Every once in a while you get a taste of what the Internet would be like if it were left to a few private enterprises. One glaring example is the deplorable state of instant messaging, which, in part because of balkanization, has failed to reach the level of popularity enjoyed by plain old e-mail. Another is the paucity of high-speed DSL and cable Internet connections, which demonstrates how major service providers create islands of connectivity. It seems that private enterprises, left to their own devices, have a tough time supporting the ubiquitous and open connectivity that has been the hallmark of the government-funded Internet throughout its 30-year history.
Chat’s ruinous state is particularly unfortunate, for it threatens to set back promising initiatives that might use this technology as a foundation. In particular, lack of ubiquity in instant messaging could hobble Apple Computer’s latest breakthrough product, a camera and software package for videoconferencing that is very good.

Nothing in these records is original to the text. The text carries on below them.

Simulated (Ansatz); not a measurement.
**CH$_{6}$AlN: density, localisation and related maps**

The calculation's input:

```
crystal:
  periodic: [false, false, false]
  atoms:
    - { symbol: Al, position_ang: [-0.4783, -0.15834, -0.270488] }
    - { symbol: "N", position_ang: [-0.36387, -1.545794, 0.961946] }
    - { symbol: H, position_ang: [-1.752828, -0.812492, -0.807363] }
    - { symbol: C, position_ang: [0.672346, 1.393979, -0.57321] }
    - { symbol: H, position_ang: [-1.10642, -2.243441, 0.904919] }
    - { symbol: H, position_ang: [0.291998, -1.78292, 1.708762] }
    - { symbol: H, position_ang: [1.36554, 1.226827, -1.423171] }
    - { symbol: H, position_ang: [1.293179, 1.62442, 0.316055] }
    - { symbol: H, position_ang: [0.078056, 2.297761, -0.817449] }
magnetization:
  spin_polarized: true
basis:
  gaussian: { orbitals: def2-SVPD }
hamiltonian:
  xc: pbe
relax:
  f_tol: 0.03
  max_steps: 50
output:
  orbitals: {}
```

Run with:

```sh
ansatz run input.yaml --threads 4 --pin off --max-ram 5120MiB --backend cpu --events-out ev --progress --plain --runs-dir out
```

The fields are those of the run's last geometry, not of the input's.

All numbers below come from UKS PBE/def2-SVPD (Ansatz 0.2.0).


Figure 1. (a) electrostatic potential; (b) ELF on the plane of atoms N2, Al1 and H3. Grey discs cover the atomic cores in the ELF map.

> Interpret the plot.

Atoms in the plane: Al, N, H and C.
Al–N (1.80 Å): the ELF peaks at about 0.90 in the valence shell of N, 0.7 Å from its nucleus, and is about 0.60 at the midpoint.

Released last month, Apple’s iSight, which retails for US$149.95, is a terrific little video camera that hooks up to a Macintosh via Firewire and delivers excellent real-time videoconferencing over the Internet when used over a broadband cable connection. In conjunction with a new multimedia version of Apple’s iChat software, iSight delivers fluid motion and crisp images, and it also can be used without video as a form of Internet phone calling. I’ve been testing iSight and iChat A/V, as the program is called, for about a week with various friends and family members. The overall effect is powerful.
Hallmark Ease of Use
The whole setup has the kind of ease-of-use you’d expect from Apple. As soon as you plug iSight into a Firewire port, the iChat software loads, and you need only click on a buddy-list entry to “dial up” an interlocutor. If you’re doing a video chat, a window appears showing the live feed from your correspondent’s iSight camera, and you can see how you appear to him or her in a miniature picture-in-picture frame. Even when blown up to occupy all of a 17-inch monitor, iSight delivers very fine real-time video. Videoconferences traditionally have looked like something transmitted from a hidden bunker, with participants acquiring deep shadows and a ghastly sallow tint. In contrast, iSight performs color and light balancing, along with autofocus, so one’s appearance is quite palatable, even with five-o’clock shadow.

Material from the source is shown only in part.